Cant deploy the trained model on Azure ML service

Question

Unable to deploy the trained model using Azure Machine Learning SDK v2

I have created and trained the model whose directory looks something like this -

The main model script is 'OpenTag2018' and that script is importing other scripts from the subfolder.

I have also created the sore.py that runs when the model is being deployed.

import logging
import os
import json
import mlflow
from io import StringIO
from mlflow.pyfunc.scoring_server import infer_and_parse_json_input, predictions_to_json
import sys
from time import strftime, localtime
from collections import Counter
from config import opt
from pytorch_transformers import BertTokenizer
import random
import numpy as np 
import torch 
from tqdm import tqdm

def init():
    global model
    # "model" is the path of the mlflow artifacts when the model was registered. For automl
    # models, this is generally "mlflow-model".
    model_path = os.path.join(os.getenv("AZUREML_MODEL_DIR"), "use-case1-model")
    model = mlflow.pyfunc.load_model(model_path)
    logging.info("Init complete")


def run(raw_data):
    data = json.loads(raw_data)
    title = data["title"]
    att = data["attributes"]

    tokenizer = BertTokenizer.from_pretrained('bert-base-uncased')
    def is_english_char(cp):
        """Checks whether CP is the codepoint of an English character."""
        if ((cp >= 0x0041 and cp <= 0x005A) or  # uppercase A-Z
            (cp >= 0x0061 and cp <= 0x007A) or  # lowercase a-z
            (cp >= 0x00C0 and cp <= 0x00FF) or  # Latin-1 Supplement
            (cp >= 0x0100 and cp <= 0x017F) or  # Latin Extended-A
            (cp >= 0x0180 and cp <= 0x024F) or  # Latin Extended-B
            (cp >= 0x1E00 and cp <= 0x1EFF) or  # Latin Extended Additional
            (cp >= 0x2C60 and cp <= 0x2C7F) or  # Latin Extended-C
            (cp >= 0xA720 and cp <= 0xA7FF) or  # Latin Extended-D
            (cp >= 0xAB30 and cp <= 0xAB6F) or  # Latin Extended-E
            (cp >= 0xFB00 and cp <= 0xFB06)):  # Alphabetic Presentation Forms
            return True

        return False

    max_len = 40
    def X_padding(ids):
        if len(ids) >= max_len:  
            return ids[:max_len]
        ids.extend([0]*(max_len-len(ids))) 
        return ids

    tag_max_len = 6
    def tag_padding(ids):
        if len(ids) >= tag_max_len: 
            return ids[:tag_max_len]
        ids.extend([0]*(tag_max_len-len(ids))) 
        return ids


    def nobert4token(tokenizer, title, attribute):

     def get_char(sent):
        tmp = []
        s = ''
        for char in sent.strip():
            if char.strip():
                cp = ord(char)
                if is_english_char(cp):
                    if s:
                        tmp.append(s)
                    tmp.append(char)
                    s = ''
                else:
                    s += char
            elif s:
                tmp.append(s)
                s = ''
        if s:
            tmp.append(s)
        return tmp

        title_list = get_char(title)
        attribute_list = get_char(attribute)
        print(title_list)



        title_list = tokenizer.convert_tokens_to_ids(title_list)
        attribute_list = tokenizer.convert_tokens_to_ids(attribute_list)
        print(title_list)

        return title_list, attribute_list



    t , a = nobert4token(tokenizer, title.lower(), att[0])

    x = X_padding(t)
    y = tag_padding(a)

    tensor_a = torch.tensor(y, dtype=torch.int32)
    tensor_a = torch.unsqueeze(tensor_a, dim=0).to('cuda')
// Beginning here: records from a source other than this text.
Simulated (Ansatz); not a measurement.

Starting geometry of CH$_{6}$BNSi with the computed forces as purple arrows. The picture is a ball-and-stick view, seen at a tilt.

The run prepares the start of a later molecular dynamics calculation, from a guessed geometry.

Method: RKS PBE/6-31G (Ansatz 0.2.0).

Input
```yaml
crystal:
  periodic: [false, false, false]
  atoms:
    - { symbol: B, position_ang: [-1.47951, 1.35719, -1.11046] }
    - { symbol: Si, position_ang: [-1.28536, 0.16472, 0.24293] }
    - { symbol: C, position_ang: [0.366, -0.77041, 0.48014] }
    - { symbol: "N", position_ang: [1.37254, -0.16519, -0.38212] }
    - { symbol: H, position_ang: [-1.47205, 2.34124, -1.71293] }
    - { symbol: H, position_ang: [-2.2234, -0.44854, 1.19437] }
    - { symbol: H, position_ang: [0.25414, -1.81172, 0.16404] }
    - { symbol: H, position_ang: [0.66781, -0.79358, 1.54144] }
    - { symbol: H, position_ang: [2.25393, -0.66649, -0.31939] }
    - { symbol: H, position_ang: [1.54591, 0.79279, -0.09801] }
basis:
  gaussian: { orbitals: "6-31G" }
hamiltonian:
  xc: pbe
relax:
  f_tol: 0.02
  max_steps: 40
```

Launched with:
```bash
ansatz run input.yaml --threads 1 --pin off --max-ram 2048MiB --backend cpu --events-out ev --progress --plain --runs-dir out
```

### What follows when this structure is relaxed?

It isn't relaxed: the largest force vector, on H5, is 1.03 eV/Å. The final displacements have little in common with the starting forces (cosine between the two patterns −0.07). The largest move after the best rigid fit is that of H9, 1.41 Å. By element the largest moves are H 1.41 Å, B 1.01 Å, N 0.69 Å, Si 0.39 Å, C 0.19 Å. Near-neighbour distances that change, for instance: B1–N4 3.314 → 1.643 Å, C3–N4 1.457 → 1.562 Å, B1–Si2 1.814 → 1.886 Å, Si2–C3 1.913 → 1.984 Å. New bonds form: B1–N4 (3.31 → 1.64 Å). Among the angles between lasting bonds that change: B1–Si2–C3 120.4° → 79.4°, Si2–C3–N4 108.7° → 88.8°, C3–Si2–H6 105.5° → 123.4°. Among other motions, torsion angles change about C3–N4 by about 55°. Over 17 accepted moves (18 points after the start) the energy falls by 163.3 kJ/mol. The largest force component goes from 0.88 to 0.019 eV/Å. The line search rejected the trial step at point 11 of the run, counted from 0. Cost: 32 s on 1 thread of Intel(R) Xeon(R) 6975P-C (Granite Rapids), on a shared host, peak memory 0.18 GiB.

    tensor_t = torch.tensor(x, dtype=torch.int32)
    tensor_t = torch.unsqueeze(tensor_t, dim=0).to('cuda')

    output = model.predict([tensor_t,tensor_a])

    predict_list = output.tolist()[0]

    for i in range(len(predict_list)):
                start_p, end_p= 0,0
                for index,value in enumerate(predict_list[i]):
                    if value == 1:
                        start_p = index
                        j = index
                        while(predict_list[i][j]!=3):
                            j = j + 1
                            end_p = j
                preds = (tensor_t[i][start_p : end_p])
                words_p = tokenizer.convert_ids_to_tokens([i.item() for i in preds.cpu() if i.item()>0])
    return ' '.join(words_p)

This is how my function calls look like -

from azure.ai.ml import MLClient
from azure.ai.ml.entities import (
    ManagedOnlineEndpoint,
    ManagedOnlineDeployment,
    Model,
    CodeConfiguration,
    Environment,
)
from azure.identity import DefaultAzureCredential

# picking the model to deploy. Here we use the latest version of our registered model
model = ml_client.models.get(name="use-case1-model", version=latest_model_version)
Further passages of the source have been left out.